Ski Areas Evolve to Meet Challenges
Taking the lift up Stowe Mountain in Vermont. (Josh Noel/Chicago Tribune/MCT)
An Ascutney Mountain Resort ski lift is seen at sunset in Ascutney, Vt., on December 18, 2013. (Valley News - Elijah Nouvelage)
At the base of Jay Peak Resort in remote northern Vermont, it’s hard to find a parking space. Visitors cram into the ski mountain’s tramway, which runs to the summit and gives guests access to many of Jay’s 77 trails.
These guests aren’t here to carve tracks in the year’s first snow, though, because this is just another Saturday in August.

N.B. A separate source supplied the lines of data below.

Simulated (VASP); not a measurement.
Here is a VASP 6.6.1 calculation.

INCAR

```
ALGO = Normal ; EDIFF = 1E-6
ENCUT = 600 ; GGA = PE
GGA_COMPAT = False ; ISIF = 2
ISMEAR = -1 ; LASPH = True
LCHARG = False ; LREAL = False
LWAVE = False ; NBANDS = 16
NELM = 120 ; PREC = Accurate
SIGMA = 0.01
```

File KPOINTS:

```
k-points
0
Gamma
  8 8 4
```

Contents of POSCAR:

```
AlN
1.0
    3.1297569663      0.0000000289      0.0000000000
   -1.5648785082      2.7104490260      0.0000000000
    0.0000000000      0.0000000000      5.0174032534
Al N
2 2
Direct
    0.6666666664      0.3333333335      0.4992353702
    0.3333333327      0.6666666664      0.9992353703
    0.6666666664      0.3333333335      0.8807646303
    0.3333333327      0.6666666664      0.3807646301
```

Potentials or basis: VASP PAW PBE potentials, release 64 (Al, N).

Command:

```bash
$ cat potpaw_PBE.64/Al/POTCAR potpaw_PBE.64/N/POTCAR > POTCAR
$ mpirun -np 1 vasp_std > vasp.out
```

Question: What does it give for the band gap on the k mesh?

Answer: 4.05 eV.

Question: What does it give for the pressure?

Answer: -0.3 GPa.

“People will come here not knowing it’s a ski resort,” said Travis Nutting, who works at Jay Peak’s Pump House indoor waterpark, a 50,000-square-foot attraction that opened in 2011 and features slides and chutes, indoor and outdoor hot tubs, a river for floating and a wave tunnel for surfing, among other activities.
Nutting said the water park can get up to 1,500 visitors a day.
The waterpark is an example of how the region’s ski resorts are diversifying their revenue streams in the face of the lingering effects of the Great Recession. At the same time, they’re ramping up their snowmaking capabilities in an effort to counter the challenges posed by climate change.
Inside the Jay Peak water park, a song by the pop music star Rihanna plays through the sound system, as families surf and swim and slide and even clamber up a rock-climbing wall. An enormous video screen hangs from the ceiling. An expansive bar overlooks a promenade and the mountain.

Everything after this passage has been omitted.